Faster R-CNN (Pytorch) on Pedestrian Detection

Introduction

These codes are highly based on jwyang/faster-rcnn.pytorch, and modify it to apply on Pedestrian Detection

In the implementing of jwyang/faster-rcnn.pytorch, there're several unique and new features compared with the above implementations:

It is pure Pytorch code. We convert all the numpy implementations to pytorch!
It supports multi-image batch training. We revise all the layers, including dataloader, rpn, roi-pooling, etc., to support multiple images in each minibatch.
It supports multiple GPUs training. We use a multiple GPU wrapper (nn.DataParallel here) to make it flexible to use one or more GPUs, as a merit of the above two features.
It supports three pooling methods. We integrate three pooling methods: roi pooing, roi align and roi crop. More importantly, we modify all of them to support multi-image batch training.
It is memory efficient. We limit the image aspect ratio, and group images with similar aspect ratios into a minibatch. As such, we can train resnet101 and VGG16 with batchsize = 4 (4 images) on a sigle Titan X (12 GB). When training with 8 GPU, the maximum batchsize for each GPU is 3 (Res101), totally 24.
It is faster. Based on the above modifications, the training is much faster. We report the training speed on NVIDIA TITAN Xp in the tables below.

Enviroment

Python 3.6
Pytorch 1.0
CUDA 9.2
Opencv 3.4

Sorry for the Docker file missed

Preparation

Download codes

Firstly, clone the code

git clone https://github.com/dynotw/Pedestrian-Detection-Faster-R-CNN.git

Then, create a folder:

cd faster-rcnn.pytorch && mkdir data

DataSet

Due to size of dataset, I can't store it in my Google Drive, so I can't provide processed dataset for you. If you meet any probelm, you can contact me.
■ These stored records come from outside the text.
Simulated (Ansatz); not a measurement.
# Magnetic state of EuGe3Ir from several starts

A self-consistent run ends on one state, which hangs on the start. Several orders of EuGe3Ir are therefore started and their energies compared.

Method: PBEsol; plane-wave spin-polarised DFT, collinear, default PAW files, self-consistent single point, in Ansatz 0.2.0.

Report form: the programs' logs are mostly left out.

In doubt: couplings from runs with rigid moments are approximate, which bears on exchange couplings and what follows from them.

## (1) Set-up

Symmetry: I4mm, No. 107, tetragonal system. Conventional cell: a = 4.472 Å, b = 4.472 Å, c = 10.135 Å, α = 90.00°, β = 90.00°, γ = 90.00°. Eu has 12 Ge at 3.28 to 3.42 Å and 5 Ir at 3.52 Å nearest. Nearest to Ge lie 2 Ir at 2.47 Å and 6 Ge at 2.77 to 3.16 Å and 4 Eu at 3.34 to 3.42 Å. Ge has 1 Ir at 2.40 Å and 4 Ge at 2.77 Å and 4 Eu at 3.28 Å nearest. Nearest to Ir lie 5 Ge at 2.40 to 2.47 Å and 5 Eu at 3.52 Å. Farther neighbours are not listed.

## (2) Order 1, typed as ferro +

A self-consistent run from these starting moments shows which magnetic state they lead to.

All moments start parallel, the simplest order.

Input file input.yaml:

Because we only care about pedestrian detection scenario, we only use pedestrian dataset provided by Caltech. In order to simplify this application, I only do binary classification, person or background, thus I only keep 'person' label in Caltech Pedestrian Dataset.

We need to pre-process Caltech Pedestrain Dataset by the following steps:

Transfer .seq file into .jpg image
Transfer .vbb file into .xml file. Please notice I only keep 'person' label
Make train, valid, test dataset, by generating train,txt, valid.text and test.txt to imply which .jpg and .xxml in each dataset.
Put the above files into respective directory

File Structure

|VOCdevkit                        <- Contains all 
|   |Annotations                  <- Contains .xml files 
|   |JPEGImages                   <- Contains .jpg files 
|   |ImagegSets
|       |Main                     <- Contains .txt files

Please make sure .jpg files, .xml files and .txt files are match with each other.

Pretrained Model

I used two pretrained models in jwyang/faster-rcnn.pytorch experiments, VGG and ResNet101. You can download these two models from:

VGG16: Dropbox, VT Server
ResNet101: Dropbox, VT Server

Download them and put them into the data/pretrained_model/.

Compilation

Install all the python dependencies using pip:

pip install -r requirements.txt

Compile the cuda dependencies using following simple commands:

cd lib
python setup.py build develop

It will compile all the modules you need, including NMS, ROI_Pooing, ROI_Align and ROI_Crop. The default version is compiled with Python 2.7, please compile by yourself if you are using a different python version.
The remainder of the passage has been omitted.